Wrigley Field

Chicago, IL

Review by Joel

(Senior Wrigleyville Correspondent)

Wrigley Field is the home of the Chicago Cubs of the National League. I have been to Wrigley many times and grow to love it more with each visit. It suddenly appears out of nowhere while driving through the North Side neighborhoods. Once you reach it, though, the festive atmosphere and optimism of Cub fans for the day's battle surprise you even more. 

One must go through the front gate at Wrigley, under the big sign that welcomes you to the "Home of the Cubs" (unless you have bleacher seats). This isn't a stadium rule, merely a suggestion. The walkways beneath the stadium are not wide, but they aren't a maze, either. In fact, there is very little navigating to do at Wrigley. You do not have to climb many escalators or ramps.

Wrigley Field, Chicago, IL

There is only one section of bad seats at Wrigley. If you have a lower deck ticket on either the first or third base side, make sure you are not more than 30 rows from the field. Any deeper finds you under the upper deck, and visibility of the scoreboard and pop flies drops to zero. I recommend getting tickets in the upper deck if you can not get into the first 30 rows.

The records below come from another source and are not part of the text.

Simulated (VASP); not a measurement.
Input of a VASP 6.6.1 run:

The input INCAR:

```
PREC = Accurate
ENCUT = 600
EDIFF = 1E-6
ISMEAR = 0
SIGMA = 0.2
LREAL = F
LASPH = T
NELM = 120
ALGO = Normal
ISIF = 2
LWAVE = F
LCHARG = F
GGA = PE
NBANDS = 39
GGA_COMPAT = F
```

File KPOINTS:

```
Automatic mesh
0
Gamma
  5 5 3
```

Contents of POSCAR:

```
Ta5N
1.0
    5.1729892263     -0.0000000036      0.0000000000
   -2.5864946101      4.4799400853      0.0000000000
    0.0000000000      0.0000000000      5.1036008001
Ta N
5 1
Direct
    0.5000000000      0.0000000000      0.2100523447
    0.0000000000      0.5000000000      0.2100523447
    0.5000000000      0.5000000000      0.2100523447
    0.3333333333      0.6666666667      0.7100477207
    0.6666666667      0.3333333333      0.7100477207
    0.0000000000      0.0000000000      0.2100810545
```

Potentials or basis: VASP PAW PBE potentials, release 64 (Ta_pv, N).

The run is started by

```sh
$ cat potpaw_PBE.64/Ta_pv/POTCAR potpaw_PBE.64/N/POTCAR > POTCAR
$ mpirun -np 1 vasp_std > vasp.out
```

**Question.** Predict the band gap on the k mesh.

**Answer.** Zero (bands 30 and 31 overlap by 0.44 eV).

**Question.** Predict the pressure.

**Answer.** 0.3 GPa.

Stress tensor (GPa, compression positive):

Cub fans help create the Wrigley Experience. They can make an 8-0 first inning deficit into an exciting game. They have constant optimism and hope and a non-violent attitude toward losing. I have often heard, "Maybe next game." This game featured a cross-town matchup against the Chicago White Sox. The crowd was lively and the place was absolutely packed. Sosa hit a grand slam and the Cubs won. You'd think they'd won the World Series.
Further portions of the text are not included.